Naive Bayes

Chapter 6: Probabilistic Classification — Naive Bayes

Learning objectives

State Bayes' theorem and apply it to classification
Explain the 'naive' independence assumption and its implications
Distinguish Gaussian, Multinomial, and Bernoulli Naive Bayes
Write the Gaussian NB probability formula
Identify use cases and limitations of Naive Bayes
Apply NB to geoscience classification problems

Bayes' Theorem

Bayes' theorem is the foundation of Bayesian inference. It relates the conditional probability of a hypothesis given evidence to the probability of the evidence given the hypothesis:

Bayes' Theorem

P(A|B) = \frac{P(B|A) \cdot P(A)}{P(B)}

where:

$P(A|B)$ = posterior: probability of hypothesis A given evidence B
$P(B|A)$ = likelihood: probability of evidence B given hypothesis A is true
$P(A)$ = prior: probability of hypothesis A before seeing evidence
$P(B)$ = evidence (normalizing constant): total probability of observing B

For classification, we want to find the class $C_k$ with the highest posterior probability given a feature vector $\mathbf{x} = (x_1, x_2, \ldots, x_n)$ :

\hat{y} = \arg\max_{C_k} P(C_k | x_1, x_2, \ldots, x_n) = \arg\max_{C_k} \frac{P(x_1, x_2, \ldots, x_n | C_k) \cdot P(C_k)}{P(x_1, x_2, \ldots, x_n)}

Since $P(x_1, \ldots, x_n)$ is the same for all classes (it is just a normalizing constant), we can simplify to:

\hat{y} = \arg\max_{C_k} P(x_1, x_2, \ldots, x_n | C_k) \cdot P(C_k)

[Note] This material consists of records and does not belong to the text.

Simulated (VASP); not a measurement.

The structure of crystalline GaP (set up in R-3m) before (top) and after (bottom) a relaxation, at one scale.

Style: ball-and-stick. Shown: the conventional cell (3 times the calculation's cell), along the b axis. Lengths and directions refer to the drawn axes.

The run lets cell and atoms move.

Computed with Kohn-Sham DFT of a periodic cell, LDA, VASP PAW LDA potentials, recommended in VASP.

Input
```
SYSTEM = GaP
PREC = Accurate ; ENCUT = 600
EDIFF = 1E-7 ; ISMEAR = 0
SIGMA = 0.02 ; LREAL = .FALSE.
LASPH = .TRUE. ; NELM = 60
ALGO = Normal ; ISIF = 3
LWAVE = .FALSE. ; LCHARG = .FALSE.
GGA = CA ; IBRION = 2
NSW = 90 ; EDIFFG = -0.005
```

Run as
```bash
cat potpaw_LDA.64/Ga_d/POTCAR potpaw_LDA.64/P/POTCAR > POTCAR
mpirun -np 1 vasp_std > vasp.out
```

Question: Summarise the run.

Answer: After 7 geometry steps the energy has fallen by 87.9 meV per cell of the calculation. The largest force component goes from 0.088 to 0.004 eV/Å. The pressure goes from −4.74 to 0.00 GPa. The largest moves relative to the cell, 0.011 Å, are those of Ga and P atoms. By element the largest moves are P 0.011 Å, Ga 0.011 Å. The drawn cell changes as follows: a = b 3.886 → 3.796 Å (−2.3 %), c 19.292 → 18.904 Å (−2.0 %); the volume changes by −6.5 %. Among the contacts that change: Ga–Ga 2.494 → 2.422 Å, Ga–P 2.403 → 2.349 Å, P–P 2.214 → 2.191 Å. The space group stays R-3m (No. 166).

The "Naive" Independence Assumption

The joint likelihood $P(x_1, x_2, \ldots, x_n | C_k)$ is extremely difficult to estimate because it requires modeling the joint distribution of all features. With $n$ continuous features, this requires an $n$ -dimensional probability density — impossible to estimate reliably from limited data.

The naive assumption simplifies this dramatically by assuming that all features are conditionally independent given the class:

Naive Independence Assumption

P(x_1, x_2, \ldots, x_n | C_k) = \prod_{i=1}^{n} P(x_i | C_k)

This means that knowing the class, the features are independent of each other. Each feature contributes independently to the evidence for each class.

This assumption is almost always wrong in practice (e.g., GR and NPHI are correlated within each lithofacies). However, Naive Bayes often works well in practice because:

Even if the probability estimates are inaccurate, the ranking of classes may still be correct.
The decision boundary is all that matters for classification — exact probabilities are not needed.
With limited training data, the simpler model may generalize better (bias-variance tradeoff).

Types of Naive Bayes

Gaussian Naive Bayes

Assumes each feature follows a normal (Gaussian) distribution within each class:

P(x_i | C_k) = \frac{1}{\sqrt{2\pi\sigma_{k,i}^2}} \exp\left(-\frac{(x_i - \mu_{k,i})^2}{2\sigma_{k,i}^2}\right)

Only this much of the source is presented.